For me, photography is a deeply personal, deeply held thing. Ever since I started down this road of becoming a photographer and learning my craft, I have known that photographing women would be my life’s work. I have spent a lot of time thinking about why this is so powerful for me, why women specifically have shaped my craft and narrative so much over the past several years, and have truly become the framework with which I build my work.
When I really look at my work, I see an attempt to capture something authentic and powerful. My goal is always to make portraits that are provoking in their frankness. I want images that are a conversation rather than an object; I want my subjects to speak. I want them to quietly yell, and as a woman, I want to yell, too.
I am not uncommon in my own lack of self-esteem. I constantly battle imposter syndrome, a fat body that makes me uncomfortable, a deep belief that who I am and what I have to say is worthless. In photographing women in a way that is powerful and meaningful, I am hoping to find meaning in myself.

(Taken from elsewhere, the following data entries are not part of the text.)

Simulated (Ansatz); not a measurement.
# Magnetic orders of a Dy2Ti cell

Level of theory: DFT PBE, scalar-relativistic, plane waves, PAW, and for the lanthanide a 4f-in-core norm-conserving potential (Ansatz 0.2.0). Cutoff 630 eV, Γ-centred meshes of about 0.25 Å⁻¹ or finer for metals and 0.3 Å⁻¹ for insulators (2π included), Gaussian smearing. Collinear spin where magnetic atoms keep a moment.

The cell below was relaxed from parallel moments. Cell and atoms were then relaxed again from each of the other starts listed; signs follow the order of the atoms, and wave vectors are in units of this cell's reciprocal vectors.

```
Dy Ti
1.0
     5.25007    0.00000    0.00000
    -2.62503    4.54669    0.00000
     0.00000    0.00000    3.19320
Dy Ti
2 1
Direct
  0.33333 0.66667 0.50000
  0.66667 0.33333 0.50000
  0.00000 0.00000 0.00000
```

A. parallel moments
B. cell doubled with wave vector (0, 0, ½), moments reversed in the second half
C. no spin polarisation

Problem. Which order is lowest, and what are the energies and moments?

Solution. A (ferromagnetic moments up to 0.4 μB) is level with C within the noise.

It is a deeply held thing.
My other goal in photographing women is perhaps even more personal, held even closer. I photograph them because I love them. Living pretty much exclusively in the closet has made me want to show my attraction to and love for women in ways that are subtle, but, for me, brazen. I am not exclusively gay--I currently have a male partner--but there is definitely a part of me that wants to live that love in the open. I do so through my work.
Ultimately, I photograph women because I want to engage in a conversation, about how to create a body of work that is of living, breathing people. I want to listen to and retell stories through landscapes, and I want to live a life that is open and free, and have it reflect through my work.